Every self-respecting developer has written a workflow engine in their life. I have a lot of self respect :)
This is an effort to collect and share my knowledge on design principles for implementing workflow engines. This repo is a scratchpad in which I am starting to collect and document ideas. It might end up as a series of blog posts or a book.
- What is a workflow engine
- What's it used for
- Business process management
- Rapid prototyping
- Coordinate usertasks
- Combine user tasks and enterprise integrations
- More generic description of a workflow:
- Graph based diagram
- Represents an execution flow
- Ability to wait & resume execution (aka long running)
- This usually implies persisting the execution state
- What's so hard about it?
- Programming languages can't wait persistent
- Programming languages can't be represented graphically
-
Provide a formal, minimal definition of the fundamental workflow engine concepts.
- Establish a common vocabulary amongst engine builders and academics.
- Petri nets --> not used in practice, only by academics. We must ensure that the new model also has the same appeal to academics to perform their research on.

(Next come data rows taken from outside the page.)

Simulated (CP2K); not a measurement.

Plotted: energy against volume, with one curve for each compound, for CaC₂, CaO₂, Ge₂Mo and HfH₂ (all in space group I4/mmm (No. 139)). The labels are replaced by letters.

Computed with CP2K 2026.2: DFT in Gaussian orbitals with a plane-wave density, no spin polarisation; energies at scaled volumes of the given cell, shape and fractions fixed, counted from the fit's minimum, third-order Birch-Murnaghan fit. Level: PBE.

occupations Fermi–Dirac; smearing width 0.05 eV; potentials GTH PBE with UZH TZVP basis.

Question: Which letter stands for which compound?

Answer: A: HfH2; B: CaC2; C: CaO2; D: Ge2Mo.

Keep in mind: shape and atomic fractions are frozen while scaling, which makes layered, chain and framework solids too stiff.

- BPMN --> too complex, no precise execution semantics, confusing
- Finite state machines --> comes close, but not sufficient
-
Separate fundamental workflow concepts from infrastructure
- Each 'language' has
- Its own set of control and functional activities
- Its own infrastructure
- In case of embedded, also a persistence infrastructure
- Workflow & BPM products are a combination of a hidden form of state machine and a lot of infrastructure build on top.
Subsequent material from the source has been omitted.